First, did you know you have the ability to pay your taxes with a credit card? The Internal Revenue Services (IRS) works with three approved payment processors to allow credit card transactions. However, at a minimum, you’ll pay a convenience charge of 1.96%.

In some cases, this additional fee is worth it. Some cards offer more than 1.96% in cash back or rewards points, according to TPG valuations. TPG reader Mark Copella wants to know how tax payments are processed — and whether they show as cash advances or a normal transaction.

In the future, I know I want to use my card to pay for taxes. It makes sense for me even with the fees. However, how can I confirm that my card counts tax payments as purchases that get cash back applied? In other words, will it count as a cash advance?

First, a cash advance is a feature that allows you to withdraw some portion of your credit line as cash. However, they typically incur high transaction fees and high-interest rates. Plus, cash advances don’t count as qualifying purchases so you won’t earn rewards.

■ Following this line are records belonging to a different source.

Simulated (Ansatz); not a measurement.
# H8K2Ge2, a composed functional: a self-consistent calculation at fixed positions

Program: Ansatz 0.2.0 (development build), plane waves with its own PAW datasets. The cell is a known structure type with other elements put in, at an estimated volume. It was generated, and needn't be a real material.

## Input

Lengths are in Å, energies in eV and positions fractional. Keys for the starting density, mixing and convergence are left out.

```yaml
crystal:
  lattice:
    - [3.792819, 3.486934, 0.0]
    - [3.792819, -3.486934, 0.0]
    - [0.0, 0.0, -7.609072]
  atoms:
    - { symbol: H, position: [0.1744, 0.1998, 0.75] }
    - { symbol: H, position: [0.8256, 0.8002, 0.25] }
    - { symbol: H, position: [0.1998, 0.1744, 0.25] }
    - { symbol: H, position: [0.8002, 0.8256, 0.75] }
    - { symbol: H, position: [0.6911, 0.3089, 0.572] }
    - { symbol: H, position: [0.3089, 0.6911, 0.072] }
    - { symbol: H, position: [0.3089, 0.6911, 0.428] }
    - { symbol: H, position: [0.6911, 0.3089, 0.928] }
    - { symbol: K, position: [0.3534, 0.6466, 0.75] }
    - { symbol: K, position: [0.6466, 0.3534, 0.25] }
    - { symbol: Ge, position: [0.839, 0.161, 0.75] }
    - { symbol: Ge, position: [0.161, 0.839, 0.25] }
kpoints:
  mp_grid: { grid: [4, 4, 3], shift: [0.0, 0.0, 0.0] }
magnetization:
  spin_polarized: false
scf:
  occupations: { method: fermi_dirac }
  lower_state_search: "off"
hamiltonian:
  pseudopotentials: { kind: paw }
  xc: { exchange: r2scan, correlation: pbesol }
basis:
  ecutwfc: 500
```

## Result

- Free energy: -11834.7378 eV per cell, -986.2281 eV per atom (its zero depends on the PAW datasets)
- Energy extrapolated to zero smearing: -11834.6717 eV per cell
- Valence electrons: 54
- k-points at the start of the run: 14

To mitigate the risk of accidentally triggering a cash advance, try reducing the cash advance limit allowed on your card. Many card issuers will allow you to set it all the way to zero, so any transaction that codes as a cash advance will simply be declined.

But for Mark, the good news is that paying taxes with your credit card is not considered a cash advance. That means you’ll earn rewards on that payment.

The IRS works with these payment processors for credit card transactions (Screenshot courtesy of the IRS)

Related: Chase has updated its definition of cash-like transactions: Here’s what you need to know

For instance, PayUSATax, the credit card payment processor that charges the smallest transaction fee (1.96%) to pay your taxes with a credit card, clearly states on their website that your tax payment is not considered a cash advance.

The convenience fee is charged by Value Payment Systems, LLC to cover the cost of processing the transaction. Fees are based on the amount of the payment or payment method and are shown after selecting your payment method. Your tax payment will be treated as a retail purchase and not a cash advance purchase.

If it makes sense for you, you can pay your taxes with a credit card — and you’ll earn rewards in the process. Remember just to do the math to determine if it’s worth it, considering the minimum 1.96% transaction fee on the total amount owed.